I spent a lot of my life being a people pleaser. That’s not a good thing. It’s a sign of a codependent person. It implies that there is a strong neediness, in this case a need for love and acceptance. It sets a person up for a codependent relationship where one is the giver and the other a taker, fertile ground for growing resentments. At it’s extreme, being a people pleaser is ugly. No one likes a spineless, wishy-washy person. I like to think I was not that bad. I think of myself as a pretty capable person, so my flavor of people pleasing was trying to impress others. I needed the approval of others, and I avoided conflict, even if I had to give up something that I really should have stood for. That’s when people pleasing is harmful to ones own self, when you give up your own wants/needs/values just to please the other person so they will love you.
I am well beyond all that now. I am comfortable in my own skin. I can take good care of myself, in every way. I have a good sense of my own set of rights and wrongs, and I am true to them today. I don’t need everyone to like me. I can say no. I can identify what I want and what I need. It doesn’t mean I’m selfish. Quite to the contrary, I have always been and still am a giving person. But I no longer let others take advantage of me.

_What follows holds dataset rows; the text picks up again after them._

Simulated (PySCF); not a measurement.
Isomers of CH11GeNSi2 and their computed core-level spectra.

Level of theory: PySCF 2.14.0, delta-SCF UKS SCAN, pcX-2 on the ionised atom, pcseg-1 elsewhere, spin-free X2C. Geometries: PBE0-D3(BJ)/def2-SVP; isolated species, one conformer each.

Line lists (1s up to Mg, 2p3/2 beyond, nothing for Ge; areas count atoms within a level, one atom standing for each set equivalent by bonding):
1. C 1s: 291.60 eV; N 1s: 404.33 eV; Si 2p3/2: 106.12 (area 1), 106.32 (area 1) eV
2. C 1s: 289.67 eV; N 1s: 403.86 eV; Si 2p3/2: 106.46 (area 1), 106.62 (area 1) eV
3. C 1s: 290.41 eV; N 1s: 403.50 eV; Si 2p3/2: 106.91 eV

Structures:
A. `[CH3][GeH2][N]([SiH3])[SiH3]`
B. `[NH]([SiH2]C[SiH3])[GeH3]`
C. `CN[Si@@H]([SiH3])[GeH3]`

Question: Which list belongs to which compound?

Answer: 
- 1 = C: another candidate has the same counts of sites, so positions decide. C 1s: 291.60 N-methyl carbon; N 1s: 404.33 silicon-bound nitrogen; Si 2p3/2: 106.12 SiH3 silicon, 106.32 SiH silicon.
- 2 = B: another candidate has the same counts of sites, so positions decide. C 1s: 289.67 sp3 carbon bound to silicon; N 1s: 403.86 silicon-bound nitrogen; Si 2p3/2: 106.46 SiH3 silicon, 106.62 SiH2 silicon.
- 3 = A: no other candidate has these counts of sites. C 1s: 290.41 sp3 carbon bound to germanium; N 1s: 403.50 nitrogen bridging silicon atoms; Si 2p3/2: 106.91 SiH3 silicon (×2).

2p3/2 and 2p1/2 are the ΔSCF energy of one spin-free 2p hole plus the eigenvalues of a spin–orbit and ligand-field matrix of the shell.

And this leads me to the whole point of this post. It is a New Year’s Resolution post. I have realized that I no longer need to impress others. I am what I am, take it or leave it. Take me or leave me. But that doesn’t mean I don’t care how I am, how I act. What I have also realized is that the only person I want to impress is my own self! I want to be the best that I can be in every way. I want to catch myself doing things well. Really well.
This should be a fun resolution!
Sounds like you have caught up with me.
.-= mike golch´s last blog ..Flashback Friday POSTING # 1395 =-.
I think you are on to something here. Looking in the mirror and liking what you see is what it's all about. Good for you. Excellent resolution.
Have a terrific day. Big hug to you both. 🙂
What a great resolution! I normally don't make resolutions , but I may have to adopt that one!
Mike~
LOL! Yes! You are ahead of the pack and I'm trying to catch up!
Sandee~
Thanks! At first it sounded a little selfish, but it's really not. It helps with all my relationships with people!
Jessica~
Thank you! It should be easy for you because you are already so cool! 🙂
That is a great resolution! I find too the older I get the easier it is to move in that direction. Perhaps that's part of the wisdom that one gets from getting older? You've given me some food for thought here, thanks.
.-= Elaine´s last blog ..Too Much TV May Have Deadly Toll =-.
I can relate to being a people-pleaser. It almost crippled me when I was young. Since I didn't want anybody to see me doing anything badly, I never really tried to do anything. I'd start something, see myself doing it horribly, and then quit whatever it was (drama club, sports, etc.) It was only after I stopped caring what people might think that I got into cycling and re-ignited my interest in travel.
Great resolution! 🙂
Elaine~
Thanks! I'm glad we get something for getting older besides aches and pains! 🙂
Kayla~
Don't you wish sometimes we could have a do-over? Not for everything, but for some things? Well, I'm glad that's not holding you back any longer. You are such a cool person, with such a unique perspective, it would be a shame if you didn't let your light shine!